Key Lesson: When control (manipulation or domination) is present in a relationship, it will, at some point, become intolerable.
- Memorize the proposed definition of freedom.
- What makes freedom a “radically different” way to live?
- How would you describe what Responsible Freedom is? Irresponsible Freedom?
- Explain an “Internal” and “External” view of freedom. (not the short version)
- Freedom is based on what model? Explain the model clearly.
- Memorize and explain the quote that starts with “When control….”
- In the previous quote, which party will find the relationship intolerable? Explain.
- Why is control a problem for everyone?
- Name the three words to identify when you are trying to control.
- How will a person typically respond when being controlled?
- What is the difference in your energy when you “have to” versus when you “want to?” Use a personal example to explain the difference.
- When you “have to,” what fiction do you believe? Explain it.
- What does this mean, “A good person up to no good?”

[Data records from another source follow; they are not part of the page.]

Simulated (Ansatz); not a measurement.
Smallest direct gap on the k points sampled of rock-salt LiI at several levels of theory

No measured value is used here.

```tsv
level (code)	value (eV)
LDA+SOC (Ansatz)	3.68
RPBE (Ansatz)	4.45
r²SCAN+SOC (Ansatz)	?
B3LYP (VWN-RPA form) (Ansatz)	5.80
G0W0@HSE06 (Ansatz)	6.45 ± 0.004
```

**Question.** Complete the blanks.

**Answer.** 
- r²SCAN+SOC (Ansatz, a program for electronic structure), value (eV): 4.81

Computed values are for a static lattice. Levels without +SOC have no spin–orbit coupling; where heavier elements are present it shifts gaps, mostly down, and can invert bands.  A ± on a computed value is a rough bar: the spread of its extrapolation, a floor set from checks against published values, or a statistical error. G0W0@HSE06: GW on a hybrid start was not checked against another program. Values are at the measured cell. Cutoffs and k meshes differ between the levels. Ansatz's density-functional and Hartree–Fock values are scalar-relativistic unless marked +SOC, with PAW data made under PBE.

- Why does a “good person” feel they are not understood?
- Memorize and explain, “Imaginary fears refuse to use MAY for unknown outcomes.”
- Memorize the acronym “FEAR” and explain what it means.
- How would you benefit by remembering change is their responsibility? What is your responsibility?
- Explain the control boomerang.
- Is this phrase correct? “I decided to give them freedom.” Explain.
- How does changing your words from “should, ought, or must” help you?
- Explain Primary and Secondary Choices.
- What one crucial value helps you use your freedom responsibly?
- What happens to your freedom when you put it underneath love?
- Use a truth table. A husband says, “She should respect me because I am showing love to her!”
- If someone asks, “What if they never change?” What would you say to them?